Posted: 03/28/2012 5:26 pm

The great economic revolutions in history occur when new communication technologies converge with new energy systems. New energy revolutions make possible more expansive and integrated trade. Accompanying communication revolutions manage the new complex commercial activities made possible by the new energy flows.

Today, Internet technology and renewable energies are beginning to merge to create a new infrastructure for a Third Industrial Revolution (TIR) that will change the way power is distributed in the 21st century. In the coming era, hundreds of millions of people will produce their own renewable energy in their homes, offices, and factories and share green electricity with each other in an "Energy Internet" just like we now generate and share information online. The creation of a renewable energy regime, loaded by buildings, partially stored in the form of hydrogen, distributed via a green electricity Internet, and connected to plug-in, zero-emission transport, opens the door to a Third Industrial Revolution.

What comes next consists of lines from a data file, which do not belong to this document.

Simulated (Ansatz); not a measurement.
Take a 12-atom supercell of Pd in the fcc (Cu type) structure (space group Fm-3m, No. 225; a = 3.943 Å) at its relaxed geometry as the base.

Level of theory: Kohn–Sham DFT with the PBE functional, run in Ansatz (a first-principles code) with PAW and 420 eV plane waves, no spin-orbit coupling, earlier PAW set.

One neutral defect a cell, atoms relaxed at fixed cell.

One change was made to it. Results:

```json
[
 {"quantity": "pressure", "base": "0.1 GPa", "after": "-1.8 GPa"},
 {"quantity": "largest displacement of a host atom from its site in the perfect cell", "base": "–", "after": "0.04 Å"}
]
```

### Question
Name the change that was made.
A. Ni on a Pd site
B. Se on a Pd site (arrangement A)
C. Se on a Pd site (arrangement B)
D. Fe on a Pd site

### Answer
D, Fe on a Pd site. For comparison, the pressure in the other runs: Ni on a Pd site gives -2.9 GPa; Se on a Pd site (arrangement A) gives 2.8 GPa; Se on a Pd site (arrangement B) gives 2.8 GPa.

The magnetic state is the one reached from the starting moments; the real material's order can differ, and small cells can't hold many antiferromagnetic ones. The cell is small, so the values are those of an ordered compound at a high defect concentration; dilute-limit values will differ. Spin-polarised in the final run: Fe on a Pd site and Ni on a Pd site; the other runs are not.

While the TIR economy allows millions of people to produce their own virtual information and energy, a new digital manufacturing revolution now opens up the possibility of following suit in the production of durable goods. In the new era, everyone can potentially be their own manufacturer as well as their own internet site and power company. The process is called 3-D printing; and although it sounds like science fiction, it is already coming online, and promises to change the entire way we think of industrial production.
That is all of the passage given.